Just because Howard Rosenberg has won a Pulitzer Prize for criticism doesn’t mean you should hold it against him. The longtime TV critic for the Los Angeles Times, Mr. Rosenberg exhibits all of the markings of a certified Pulitzer winner: cynicism and populism mixed with a healthy dose of liberalism.
Not So Prime Time: Chasing the Trivial on American Television (Ivan R. Dee, $26, 257 pages) is a collection of Mr. Rosenberg’s newspaper columns, cut into sections dealing with TV news, schlock television, and politics.
Of those three, it is his obsession with TV news that gets Mr. Rosenberg most exercised. He laments the state of local newscasts, the dilution of network news by its “infotainment” stepchildren (such as the “Today” show and “Prime Time Live”), and the steady merging of tabloids and traditional journalism.
Taking a decidedly fatalistic view, he laments, “If Lincoln had issued his document that freed slaves in rebelling states in the era of all-news channels instead of in 1863, they would have granted him half the screen, the rest to Laci Peterson’s memorial.”

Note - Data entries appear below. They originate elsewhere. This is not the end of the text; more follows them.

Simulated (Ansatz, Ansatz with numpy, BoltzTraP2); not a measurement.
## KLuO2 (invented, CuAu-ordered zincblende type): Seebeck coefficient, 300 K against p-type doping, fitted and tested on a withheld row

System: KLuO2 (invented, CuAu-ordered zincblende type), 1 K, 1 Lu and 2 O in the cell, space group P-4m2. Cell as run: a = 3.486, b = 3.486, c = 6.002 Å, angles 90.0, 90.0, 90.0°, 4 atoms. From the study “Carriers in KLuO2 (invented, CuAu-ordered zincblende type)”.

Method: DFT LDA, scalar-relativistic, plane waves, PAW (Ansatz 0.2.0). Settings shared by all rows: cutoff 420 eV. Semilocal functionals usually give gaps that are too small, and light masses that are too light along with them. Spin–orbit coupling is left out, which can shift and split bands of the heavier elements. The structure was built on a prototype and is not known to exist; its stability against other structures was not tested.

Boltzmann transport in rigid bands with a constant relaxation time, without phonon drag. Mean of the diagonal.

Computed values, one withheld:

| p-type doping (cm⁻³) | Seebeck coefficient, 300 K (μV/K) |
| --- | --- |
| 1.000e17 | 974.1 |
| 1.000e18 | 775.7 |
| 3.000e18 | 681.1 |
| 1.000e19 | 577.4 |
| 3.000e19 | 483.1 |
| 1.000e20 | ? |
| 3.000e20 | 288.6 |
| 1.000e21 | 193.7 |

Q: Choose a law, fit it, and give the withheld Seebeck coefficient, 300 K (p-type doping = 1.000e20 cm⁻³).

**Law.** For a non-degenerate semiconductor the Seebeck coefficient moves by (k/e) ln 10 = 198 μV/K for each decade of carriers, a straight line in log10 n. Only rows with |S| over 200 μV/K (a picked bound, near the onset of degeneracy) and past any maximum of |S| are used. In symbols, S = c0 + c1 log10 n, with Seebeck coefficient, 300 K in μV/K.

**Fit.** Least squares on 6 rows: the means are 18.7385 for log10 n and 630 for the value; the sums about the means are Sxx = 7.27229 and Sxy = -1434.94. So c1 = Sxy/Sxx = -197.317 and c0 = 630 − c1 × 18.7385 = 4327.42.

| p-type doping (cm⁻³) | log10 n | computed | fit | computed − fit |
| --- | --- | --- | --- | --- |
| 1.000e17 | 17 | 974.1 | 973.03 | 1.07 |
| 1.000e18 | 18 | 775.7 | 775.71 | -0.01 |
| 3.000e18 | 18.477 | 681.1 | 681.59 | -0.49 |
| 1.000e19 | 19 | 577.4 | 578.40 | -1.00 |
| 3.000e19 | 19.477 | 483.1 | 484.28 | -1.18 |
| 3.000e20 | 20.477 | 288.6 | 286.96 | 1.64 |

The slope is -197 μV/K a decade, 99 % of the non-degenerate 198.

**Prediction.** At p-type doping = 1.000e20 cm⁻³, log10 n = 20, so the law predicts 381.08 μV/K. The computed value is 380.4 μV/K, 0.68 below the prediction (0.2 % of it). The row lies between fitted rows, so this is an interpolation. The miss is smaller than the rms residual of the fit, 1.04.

And, “If Saddam Hussein and Michael Jackson had been taken into custody on the same day in 2003, the twenty-four hour news channels, local news, and perhaps the major networks too would have assigned the stories equal weight by splitting the screen and showing them simultaneously.”
Mr. Rosenberg should be forgiven if he sounds overly pessimistic. After all, he has to watch this stuff for a living.
On politics, he does many of the things one would expect of a West Coast liberal. He takes shots at Rush Limbaugh and G. Gordon Liddy and Fox News Channel. Arnold Schwarzenegger’s political dominance clearly bothers him and, because he’s against the death penalty, he argues that executions should be televised.
But the charm of “Not So Prime Time” is that Mr. Rosenberg often strays from the liberal script and comes in at off-angles. He resents the rude treatment the media gave to Paula Jones and argues that private infidelities can yield important insight into the character of public officials.
Further, he is initially heartened by George W. Bush’s lack of eloquence on television, saying, “A president who is awkward and relatively transparent on camera is preferable to one willing to use his pizzazz and TV mastery to potentially deceive the public.”
At the end of the day, Howard Rosenberg loves television more than he loves political ideology. He believes in television’s importance and capacity to do good — so much so that he thinks of the president as “America’s Anchorman.”
It’s this love that causes him to hate most of what’s on television. And it’s what gives “Not So Prime Time” its pleasant and tangy bite.
The one glaring area of omission in Mr. Rosenberg’s book is entertainment television, which he touches on only fleetingly. If he had dealt more extensively with TV fiction, he almost certainly would have come to the best show in the history of television: “Buffy the Vampire Slayer.”
During its seven-year run, “Buffy” earned critical praise from the far corners of the land: TV critics, academics, theologians. The show spawned college courses and books such as James South’s “Buffy the Vampire Slayer and Philosophy: Fear and Trembling in Sunnydale.”
The latest contribution to the raft of Buffy literature is Jana Riess’ What Would Buffy Do? The Vampire Slayer as Spiritual Guide (Jossey-Bass, $14.95, 183 pages). The author sets about decoding and interpreting the religious symbolism and moral messages of the show. It is not a book for the uninitiated.